Saugerties Police Chief Joseph Sinagra had his doubts, but even as the last of the department’s police officers received their body cameras in late January, Sinagra was extolling the controversial equipment. Already, he said, the body cams have begun to prove their usefulness.
And even though other police department unions have been slow to endorse use of body cameras, Lieutenant Ken Swart, president of the Saugerties Police Benevolent Association, has also endorsed their use. He, like Sinagra, said the cameras “will show how professional we are.”
While both men said they had “concerns” about aspects of their use, those concerns were far outweighed by their potential benefits.
Both men pointed to an incident earlier in January that illustrated the body cam’s usefulness.
The incident involved a man who’d been arrested and sent to Ulster County Jail from town court following a domestic dispute. Sinagra said the man intentionally struck his head against a doorframe and threw himself to the floor while being led out the courtroom door by two police officers. While being treated for his injuries, Sinagra said the man subsequently “insinuated” that he’d been assaulted by the officers.
But the insinuation couldn’t withstand the scrutiny made possible by the two officers’ body cams.
Sinagra said every call that involves a criminal investigation will be recorded, with evidence being held for a minimum of seven years. Evidence involving homicides and other serious felonies will be held indefinitely, he said. The department’s new server is more than adequate to the task storing that much information, he said.

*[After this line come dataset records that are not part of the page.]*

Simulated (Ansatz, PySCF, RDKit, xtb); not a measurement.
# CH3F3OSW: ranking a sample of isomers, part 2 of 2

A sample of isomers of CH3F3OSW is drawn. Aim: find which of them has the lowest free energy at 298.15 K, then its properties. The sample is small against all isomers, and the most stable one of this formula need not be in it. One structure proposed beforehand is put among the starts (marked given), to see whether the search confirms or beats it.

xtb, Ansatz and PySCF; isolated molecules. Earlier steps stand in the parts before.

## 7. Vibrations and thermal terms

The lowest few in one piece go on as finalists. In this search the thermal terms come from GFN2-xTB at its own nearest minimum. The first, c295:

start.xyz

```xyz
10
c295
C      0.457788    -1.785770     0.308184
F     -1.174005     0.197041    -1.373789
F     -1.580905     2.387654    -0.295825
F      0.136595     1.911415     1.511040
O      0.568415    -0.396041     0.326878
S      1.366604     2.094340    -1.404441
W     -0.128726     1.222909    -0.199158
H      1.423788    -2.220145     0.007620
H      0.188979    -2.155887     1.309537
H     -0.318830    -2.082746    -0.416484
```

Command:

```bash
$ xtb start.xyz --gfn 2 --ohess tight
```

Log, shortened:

In routine responses, officers will need to use their discretion in turning the cameras on.
“Let’s say we get a call about a mailbox bashing, where there’s not a criminal investigation involved, that won’t be recorded.”
On the other hand, an investigation into a possible domestic abuse could prove to be invaluable in what is considered by police to have the most potential for danger.
Sinagra said his main concern about their use had to do with whether juries will understand what cameras can and can’t do in the event of a shooting or other serious crime — such as providing a single point of view in situations that can call for split-second decision-making by police.
He said his own experience on a grand jury demonstrated to him how jurors don’t always understand the “spirit of the law.”
“I know we have some good ADA’s who will educate jurors,” he said.
Swart echoed Sinagra’s concern, saying “It’s a tool, it’s a camera with a single point of view.” He used the example of the man who faked his injuries to illustrate his point. “One of those cameras never caught what the other one did,” he said.
But overall, Swart characterized the body cam as “a good investigative tool.”
In the meantime, Sinagra said he found a more mundane benefit of the body cams: paperwork reduction.
He said the department has received no bogus personnel complaints about police behavior since the body cams have been introduced. “They know that if they make something up afterward, and we have a camera’s record, they can be charged with filing a false complaint.”